Atlanta amps up its entertainment industry with 27-acre Pullman Yard development

There’s a blighted train depot east of downtown Atlanta that’s getting the Hollywood treatment. In an upcoming $100 million mixed-use project, the historic Pullman Yard in the Kirkwood neighborhood will transform from a 27-acre underutilized industrial site into a new “creative city” for the entertainment industry.
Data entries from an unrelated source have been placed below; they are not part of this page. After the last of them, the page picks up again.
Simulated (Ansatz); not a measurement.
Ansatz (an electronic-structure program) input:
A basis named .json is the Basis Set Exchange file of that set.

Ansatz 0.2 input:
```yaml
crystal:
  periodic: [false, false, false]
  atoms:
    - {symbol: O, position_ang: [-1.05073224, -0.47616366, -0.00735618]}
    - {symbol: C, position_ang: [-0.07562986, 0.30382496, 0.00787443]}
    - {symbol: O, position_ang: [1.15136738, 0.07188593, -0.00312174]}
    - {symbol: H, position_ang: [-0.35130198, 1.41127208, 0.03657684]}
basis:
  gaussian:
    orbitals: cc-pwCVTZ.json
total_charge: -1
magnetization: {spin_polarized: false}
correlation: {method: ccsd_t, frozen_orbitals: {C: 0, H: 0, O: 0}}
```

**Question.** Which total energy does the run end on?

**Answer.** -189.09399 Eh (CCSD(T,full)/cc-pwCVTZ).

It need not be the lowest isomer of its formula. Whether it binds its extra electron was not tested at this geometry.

Spearheaded by the site’s new owner, Atomic Entertainment, the plan involves building a series of lofts, co-working spaces, a boutique hotel, retail, restaurants, and an outdoor concert venue to attract startups and other creatives to the east Atlanta site. A new set of renderings of the Pullman Yard masterplan was recently unveiled, featuring designs by Brooklyn-based studio OCX and Raleigh, North Carolina, firm Hobgood Architects. Atomic, led by two Los Angeles-based film producers, aims to turn the 115-year-old former railyard into Atlanta’s newest moviemaking mecca, a pedestrian-centric campus devoted to the city’s $9 billion film and television industry, and its booming music scene.

Adam Rosenfelt of Atomic believes the entire project will become a “paradigm for development” going forward. “We’re coming at this from a slightly different perspective as people that work in a collaborative art form,” he said. “This is our first building project, so we’re trying to figure out how to build a mixed-use lot blending the creative and cultural economies of food, entertainment, living, and working, rather than setting up space for the traditional big-box retail economy, which could have easily overtaken this historic area.”

Rendering of Pullman Yard renovated train depot
The existing train depots will be renovated during the first phase of construction. (Rendering courtesy OCX/Atomic Entertainment)

The site itself is formally known as Pratt-Pullman Yard and encompasses 12 buildings totaling 153,000 square feet. Constructed in 1904 as a sugar and fertilizer processing plant, it eventually developed into a repair facility for railroad sleeper cars, and during World War II, it housed munitions manufacturing. It has most recently served as the backdrop for scenes in futuristic films such as Hunger Games, Divergent, and the critically-acclaimed action movie Baby Driver. In 2009, it was placed on the National Register of Historic Places, though it has suffered from serious neglect for decades. In 2016, it was designated a local landmark.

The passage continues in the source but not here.